A pregnant woman faces the death penalty in Sudan for apostasy, after police discovered that she had been raised as a Christian despite the family’s identification as Muslim. Meriam Yehya Ibrahim also faces a sentence of flogging for marrying outside her religion, even though her husband is also Christian. The heart of both cases is the law forbidding the conversion of any Muslim to any other faith:

A Sudanese court has sentenced a Christian woman to death for renouncing Islam, her lawyer said Thursday.

Meriam Yehya Ibrahim, 27, was convicted by a Khartoum court this week of apostasy, or the renunciation of faith.

The court considers her to be Muslim.

She also was convicted of adultery.

Ibrahim’s lawyer Haram Othman told CNN that her legal team will appeal the verdict within 15 days.

According to the rights group Amnesty International, she was convicted of adultery because her marriage to a Christian man was considered void under Sharia law. She was sentenced to 100 lashes for the second crime.

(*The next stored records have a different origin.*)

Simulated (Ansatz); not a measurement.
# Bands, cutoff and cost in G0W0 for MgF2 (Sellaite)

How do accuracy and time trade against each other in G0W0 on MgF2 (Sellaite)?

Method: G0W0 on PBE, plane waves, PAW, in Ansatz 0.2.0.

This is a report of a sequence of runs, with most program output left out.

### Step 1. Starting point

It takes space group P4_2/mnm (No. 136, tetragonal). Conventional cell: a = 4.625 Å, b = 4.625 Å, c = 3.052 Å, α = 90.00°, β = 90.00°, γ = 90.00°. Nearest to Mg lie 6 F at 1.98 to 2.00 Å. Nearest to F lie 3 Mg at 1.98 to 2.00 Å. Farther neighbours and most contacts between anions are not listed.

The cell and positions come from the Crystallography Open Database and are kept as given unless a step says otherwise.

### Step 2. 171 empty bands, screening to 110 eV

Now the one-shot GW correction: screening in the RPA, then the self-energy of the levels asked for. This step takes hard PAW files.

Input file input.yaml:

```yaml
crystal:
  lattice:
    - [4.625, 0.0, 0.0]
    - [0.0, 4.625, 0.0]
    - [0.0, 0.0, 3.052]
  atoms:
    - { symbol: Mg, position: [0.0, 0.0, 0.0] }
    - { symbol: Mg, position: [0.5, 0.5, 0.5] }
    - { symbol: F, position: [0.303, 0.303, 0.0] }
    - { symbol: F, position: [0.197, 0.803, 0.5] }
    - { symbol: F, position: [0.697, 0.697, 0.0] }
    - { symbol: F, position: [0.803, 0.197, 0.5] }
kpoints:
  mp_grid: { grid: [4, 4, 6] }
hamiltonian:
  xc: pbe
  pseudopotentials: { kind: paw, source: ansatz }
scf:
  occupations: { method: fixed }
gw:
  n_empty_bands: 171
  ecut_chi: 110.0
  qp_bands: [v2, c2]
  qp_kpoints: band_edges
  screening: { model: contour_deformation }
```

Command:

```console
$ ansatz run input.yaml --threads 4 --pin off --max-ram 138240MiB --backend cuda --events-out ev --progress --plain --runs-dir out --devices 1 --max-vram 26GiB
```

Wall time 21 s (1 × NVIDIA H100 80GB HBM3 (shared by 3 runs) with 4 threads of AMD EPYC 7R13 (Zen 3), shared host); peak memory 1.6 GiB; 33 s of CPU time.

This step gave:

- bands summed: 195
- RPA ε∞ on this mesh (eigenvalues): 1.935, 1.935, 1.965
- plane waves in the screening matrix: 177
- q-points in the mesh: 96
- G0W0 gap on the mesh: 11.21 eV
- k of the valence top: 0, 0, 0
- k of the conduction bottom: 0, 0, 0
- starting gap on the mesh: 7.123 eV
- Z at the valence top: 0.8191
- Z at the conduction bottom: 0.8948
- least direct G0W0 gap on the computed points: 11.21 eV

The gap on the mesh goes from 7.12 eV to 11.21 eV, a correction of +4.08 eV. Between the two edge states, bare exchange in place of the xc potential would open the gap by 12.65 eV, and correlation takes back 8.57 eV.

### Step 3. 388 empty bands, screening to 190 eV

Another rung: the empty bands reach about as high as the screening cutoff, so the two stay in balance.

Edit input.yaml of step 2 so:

The court gave her three days to reconvert to Islam or face death. The government of Sudan also insisted that this was normal justice in Islamic countries:

In what is said to be the first case of its kind in Sudan, Ibrahim was told by a court in the capital Khartoum on Sunday that she had three days to recant her faith or face death.

Ahmed Bilal Osman, Sudan’s Information minister, told the AFP news agency: “It’s not only Sudan. In Saudi Arabia, in all the Muslim countries, it is not allowed at all for a Muslim to change his religion.”

Western nations immediately protested the court’s ruling, as did Amnesty International, which is seeking to publicize the case:

“The fact that a woman could be sentenced to death for her religious choice, and to flogging for being married to a man of an allegedly different religion is abhorrent,” said Manar Idriss, Amnesty International’s Sudan researcher. “‘Adultery’ and ‘apostasy’ are acts which should not be considered crimes at all…It is flagrant breach of international human rights law.”

The Khartoum embassies of the United States, Canada, the United Kingdom and Holland expressed their opposition to the case in a joint statement.

The US has limited resources with which to act. We have diplomatic relations with Sudan and deliver a significant amount of humanitarian aid, but we have no ambassador to Sudan; the post has been vacant for a year or more. We have sanctions still in place from the Darfur conflict, although we are also working to mediate the remaining disputes in the settlement. We could squeeze Khartoum on aid, but that would almost certainly backfire on the US in terms of public relations.

Nevertheless, we need to keep pressure in some form on Sudan to reverse this decision. We should also pray for Meriam Yehya Ibrahim, and for true justice to be done.